Our Fill Up Coffee journey started on a trip to Milan where we discovered an unforgettable coffee culture. All coffee shops offered quality and affordable coffee that surpassed anything we've had in States.  After we reached out to our own network, we met a valuable asset who was a green coffee bean trader and an eventual partner.


Our beans are bought over to Regalia Roasting Collective through a reputable coffee trade house. Our team learned how to roast so that we can control the quality of our coffee beans to our taste. The selection process is meticulous as one of our partners has experienced in supply chain management of green coffee beans. We only pick out beans that meet our niche of quality, traceability, and affordability.


FillUp had been equipped with a working team, knowledge, and quality  coffee beans. We will create a niche where the quality of service meets.



So what is specialty coffee?

Simply put...specialty coffee is the best of the best when it comes to coffee.  

The term "Specialty Coffee" was first coined by Erna Knutsen in a 1974 issue of Tea & Coffee Trade Journal.  

Specialty coffee undergoes a stringent screening process when the beans are still green (unroasted) and then evaluated during a tasting process after they are roasted called "cupping".  Cupping is the tasting process by which a highly skilled taster (much like a sommelier) evaluates and assigns scores to each of the coffee’s attributes, such as acidity, body, flavor and aroma.  Specialty coffee must possess at least one distinctive attribute in the body, flavor, aroma, or acidity; and must be free of faults and taints.  

Don't confuse "specialty coffee" with "gourmet" or "premium" coffee.  

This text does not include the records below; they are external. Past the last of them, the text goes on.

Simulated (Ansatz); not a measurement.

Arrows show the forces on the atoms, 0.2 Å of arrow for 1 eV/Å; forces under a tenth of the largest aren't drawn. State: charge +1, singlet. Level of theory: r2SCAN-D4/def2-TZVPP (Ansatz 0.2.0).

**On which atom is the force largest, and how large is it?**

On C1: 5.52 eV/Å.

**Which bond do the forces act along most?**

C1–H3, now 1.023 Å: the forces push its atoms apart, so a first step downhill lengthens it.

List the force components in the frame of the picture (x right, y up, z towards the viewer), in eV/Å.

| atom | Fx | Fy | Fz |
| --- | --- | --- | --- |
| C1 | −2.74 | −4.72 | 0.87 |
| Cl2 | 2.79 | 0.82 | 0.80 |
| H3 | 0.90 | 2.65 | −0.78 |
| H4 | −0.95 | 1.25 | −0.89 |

According to the SCAA-Specialty Coffee Association of America, specialty coffee is used to refer to coffee that is graded 80 points or above on a 100 point scale by a certified coffee taster (SCAA) or by a licensed Q Grader (CQI).

Specialty Coffee undergoes a rigorous visual inspection of a 350 gram sample searching for primary and secondary defects.  Specialty grade coffee must have zero primary defects.  Premium or Gourmet coffee allows primary and secondary defects.